From: Jiaqi Yan <jiaqiyan@google.com>
To: jackmanb@google.com, hannes@cmpxchg.org, linmiaohe@huawei.com,
ziy@nvidia.com, harry.yoo@oracle.com, willy@infradead.org
Cc: nao.horiguchi@gmail.com, david@redhat.com,
lorenzo.stoakes@oracle.com, william.roche@oracle.com,
tony.luck@intel.com, wangkefeng.wang@huawei.com,
jane.chu@oracle.com, akpm@linux-foundation.org,
osalvador@suse.de, muchun.song@linux.dev, rientjes@google.com,
duenwen@google.com, jthoughton@google.com, linux-mm@kvack.org,
linux-kernel@vger.kernel.org, Liam.Howlett@oracle.com,
vbabka@suse.cz, rppt@kernel.org, surenb@google.com,
mhocko@suse.com, Jiaqi Yan <jiaqiyan@google.com>
Subject: [PATCH v3 0/3] Only free healthy pages in high-order has_hwpoisoned folio
Date: Mon, 12 Jan 2026 00:49:20 +0000 [thread overview]
Message-ID: <20260112004923.888429-1-jiaqiyan@google.com> (raw)
At the end of dissolve_free_hugetlb_folio() that a free HugeTLB
folio becomes non-HugeTLB, it is released to buddy allocator
as a high-order folio, e.g. a folio that contains 262144 pages
if the folio was a 1G HugeTLB hugepage.
This is problematic if the HugeTLB hugepage contained HWPoison
subpages. In that case, since buddy allocator does not check
HWPoison for non-zero-order folio, the raw HWPoison page can
be given out with its buddy page and be re-used by either
kernel or userspace.
Memory failure recovery (MFR) in kernel does attempt to take
raw HWPoison page off buddy allocator after
dissolve_free_hugetlb_folio(). However, there is always a time
window between dissolve_free_hugetlb_folio() frees a HWPoison
high-order folio to buddy allocator and MFR takes HWPoison
raw page off buddy allocator.
One obvious way to avoid this problem is to add page sanity
checks in page allocate or free path. However, it is against
the past efforts to reduce sanity check overhead [1,2,3].
Introduce free_has_hwpoisoned() to "salvage" the healthy pages
and excludes the HWPoison ones in the high-order folio.
free_has_hwpoisoned() happens after free_pages_prepare(),
which already deals with both decomposing the original compound
page, updating page metadata like alloc tag and page owner.

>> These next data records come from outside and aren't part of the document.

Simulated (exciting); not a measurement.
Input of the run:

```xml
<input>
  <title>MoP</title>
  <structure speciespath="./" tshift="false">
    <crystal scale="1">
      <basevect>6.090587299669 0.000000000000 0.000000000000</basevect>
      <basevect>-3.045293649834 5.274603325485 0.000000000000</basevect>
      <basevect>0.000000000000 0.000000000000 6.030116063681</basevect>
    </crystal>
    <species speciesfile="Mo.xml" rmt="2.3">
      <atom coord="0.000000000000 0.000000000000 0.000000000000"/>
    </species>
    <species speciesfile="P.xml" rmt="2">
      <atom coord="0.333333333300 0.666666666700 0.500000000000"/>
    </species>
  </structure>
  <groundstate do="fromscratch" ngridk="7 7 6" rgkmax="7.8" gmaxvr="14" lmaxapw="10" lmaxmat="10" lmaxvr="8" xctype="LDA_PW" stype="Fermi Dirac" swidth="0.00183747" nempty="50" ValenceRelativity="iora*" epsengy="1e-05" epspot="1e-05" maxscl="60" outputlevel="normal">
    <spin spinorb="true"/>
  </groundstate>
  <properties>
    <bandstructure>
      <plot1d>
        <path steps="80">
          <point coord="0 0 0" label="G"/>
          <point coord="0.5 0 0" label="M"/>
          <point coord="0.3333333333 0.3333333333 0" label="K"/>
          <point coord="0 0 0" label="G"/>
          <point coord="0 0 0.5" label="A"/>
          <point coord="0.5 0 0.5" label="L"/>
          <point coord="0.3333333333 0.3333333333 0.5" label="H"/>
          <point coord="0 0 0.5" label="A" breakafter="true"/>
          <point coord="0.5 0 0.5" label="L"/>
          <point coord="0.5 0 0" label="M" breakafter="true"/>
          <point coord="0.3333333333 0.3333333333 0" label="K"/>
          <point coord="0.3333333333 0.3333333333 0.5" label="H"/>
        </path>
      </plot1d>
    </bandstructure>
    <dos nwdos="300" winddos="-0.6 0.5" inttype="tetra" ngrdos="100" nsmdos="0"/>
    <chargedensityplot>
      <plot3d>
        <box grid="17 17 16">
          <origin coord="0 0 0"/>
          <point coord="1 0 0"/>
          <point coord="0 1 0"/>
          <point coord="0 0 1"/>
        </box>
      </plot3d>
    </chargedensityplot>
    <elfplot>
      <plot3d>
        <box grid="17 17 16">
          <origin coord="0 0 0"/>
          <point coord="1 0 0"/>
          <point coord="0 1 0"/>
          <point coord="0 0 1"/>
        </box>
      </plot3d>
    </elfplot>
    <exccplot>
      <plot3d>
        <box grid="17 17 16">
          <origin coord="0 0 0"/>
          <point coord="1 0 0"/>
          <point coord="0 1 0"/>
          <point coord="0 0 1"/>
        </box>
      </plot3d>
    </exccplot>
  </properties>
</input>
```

Its idea is to iterate through the sub-pages of the folio to
identify contiguous ranges of healthy pages. Instead of freeing
pages one by one, decompose healthy ranges into the largest
possible blocks. Each block is freed via free_one_page() directly.
free_has_hwpoisoned has linear time complexity wrt the number
of pages in the folio. While the power-of-two decomposition
ensures that the number of calls to the buddy allocator is
logarithmic for each contiguous healthy range, the mandatory
linear scan of pages to identify PageHWPoison defines the
overall time complexity.
I tested with some test-only code [4] and hugetlb-mfr [5], by
checking the status of pcplist and freelist immediately after
dissolve_free_hugetlb_folio() a free 2M or 1G hugetlb page that
contains 1~8 HWPoison raw pages:
- HWPoison pages are excluded by free_has_hwpoisoned().
- Some healthy pages can be in zone->per_cpu_pageset (pcplist)
because pcp_count is not high enough. Many healthy pages are
in some order's zone->free_area[order].free_list (freelist).
- In rare cases, some healthy pages are in neither pcplist
nor freelist. My best guest is they are allocated before
the test checks.
To illustrate the latency free_has_hwpoisoned() added to the
freeing memory path, I tested its time cost with 8 HWPoison
pages with instrument code in [4] for 20 sample runs:
- Has HWPoison path: mean=2.02ms, stdev=0.14ms
- No HWPoison path: mean=66us, stdev=6us
free_has_hwpoisoned() is around 30x the baseline. It is far from
triggering soft lockup, and the cost is fair for handling
exceptional hardware memory errors.
Given this nontrivial overhead, checking PG_has_hwpoisoned, doing
normal free_pages_prepare(), and doing free_has_hwpoisoned() when
necessary are wrapped in free_pages_prepare_has_hwpoisoned(), which
replaces free_pages_prepare() calls in free_frozen_pages().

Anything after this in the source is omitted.